In real cameras, the image plane is actually behind the focal center, and produces an image that is symmetric about the focal center of the lens. The problem is usually simplified by placing a virtual image plane in front of the focal center.

Notion

Points, as entities in their own right, will be denoted in italics. When such points are expressed in Euclidean coordinates, we will use bold notation, and when they are expressed in projective coordinates, they will be bold with a tilde. Thus a point M in three space might be imaged at m, and m might have coordinates \({\bf m} = (u, v)\) or \(\tilde{\bf m} = (u, v, 1)\).Of course, image points can also be expressed in the camera coordinate system. When we do this we will write m as \({\bf x} = (u - u_c, v - v_c)\) or \(\tilde{\bf x} = (u - u_c, v - v_c, 1)\).

Moreover, as with the last lecture, much of the development in this lecture is done in the setting of projective geometry, which was first introduced in Lecture 1. There is one result which we will use constantly, so it is important to have it clearly understood.

The standard epipolar geometry setup involves a 3D point \(\mathbf{M}\) and two optical center \(C_1, C_2\). The projection of \(\mathbf{M}\) in each of the image planes is located at \(\mathbf{m}_1, \mathbf{m}_2\) respectively.

The line between two optical centers \(C_1, C_2\) is referred to as the baseline.

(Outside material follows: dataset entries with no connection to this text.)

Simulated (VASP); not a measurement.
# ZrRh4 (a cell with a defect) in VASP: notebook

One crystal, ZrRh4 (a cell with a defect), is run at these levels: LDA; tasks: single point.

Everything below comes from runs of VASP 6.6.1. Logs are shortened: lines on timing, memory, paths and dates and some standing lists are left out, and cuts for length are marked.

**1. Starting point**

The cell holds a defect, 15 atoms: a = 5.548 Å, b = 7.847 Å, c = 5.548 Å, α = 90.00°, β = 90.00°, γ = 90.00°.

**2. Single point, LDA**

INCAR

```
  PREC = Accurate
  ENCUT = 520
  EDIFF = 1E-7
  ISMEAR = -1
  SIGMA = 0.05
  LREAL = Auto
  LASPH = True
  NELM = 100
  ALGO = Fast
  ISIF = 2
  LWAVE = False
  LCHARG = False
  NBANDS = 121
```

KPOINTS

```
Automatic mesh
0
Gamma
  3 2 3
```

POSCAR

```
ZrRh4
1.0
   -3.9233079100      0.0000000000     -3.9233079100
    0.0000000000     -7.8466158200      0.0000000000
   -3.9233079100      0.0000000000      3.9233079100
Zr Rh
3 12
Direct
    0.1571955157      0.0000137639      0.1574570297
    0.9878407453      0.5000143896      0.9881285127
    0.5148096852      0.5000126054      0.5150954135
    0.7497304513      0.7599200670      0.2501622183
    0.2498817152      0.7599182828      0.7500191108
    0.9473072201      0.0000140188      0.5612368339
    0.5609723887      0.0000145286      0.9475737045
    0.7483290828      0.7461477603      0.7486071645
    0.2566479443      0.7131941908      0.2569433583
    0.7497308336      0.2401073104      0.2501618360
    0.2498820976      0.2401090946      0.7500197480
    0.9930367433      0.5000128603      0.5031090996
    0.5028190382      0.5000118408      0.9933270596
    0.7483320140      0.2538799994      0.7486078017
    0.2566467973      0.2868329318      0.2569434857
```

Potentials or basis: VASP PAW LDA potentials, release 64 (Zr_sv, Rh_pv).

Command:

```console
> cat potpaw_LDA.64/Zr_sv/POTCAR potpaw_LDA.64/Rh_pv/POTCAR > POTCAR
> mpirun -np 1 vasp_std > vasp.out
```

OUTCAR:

Each optical center \(C_1, C_2\) projects onto a distinct point into the other camera's image plane, as \(e_2\) and \(e_1\), respectively. Such points are called epipole or epipolar point. Alternatively, epipoles are also defined by the intersection of baseline and corresponding image planes.

An epipolar plane is defined by the two optical center \(C_1, C_2\) and the point \(M\).

An epipolar line is a function of the position of point \(M\). The two points that define the line are the epipole and the projection of \(M\) on the image plane. For example, \(\mathbf{e}_2\mathbf{m}_2, \mathbf{e}_1\mathbf{m}_1\) are epipolar lines.

All epipolar lines in one image contain the epipole. Epipolar line is the intersection of epipolar plane and corresponding image plane. All epipolar planes intersect at the epipolar line.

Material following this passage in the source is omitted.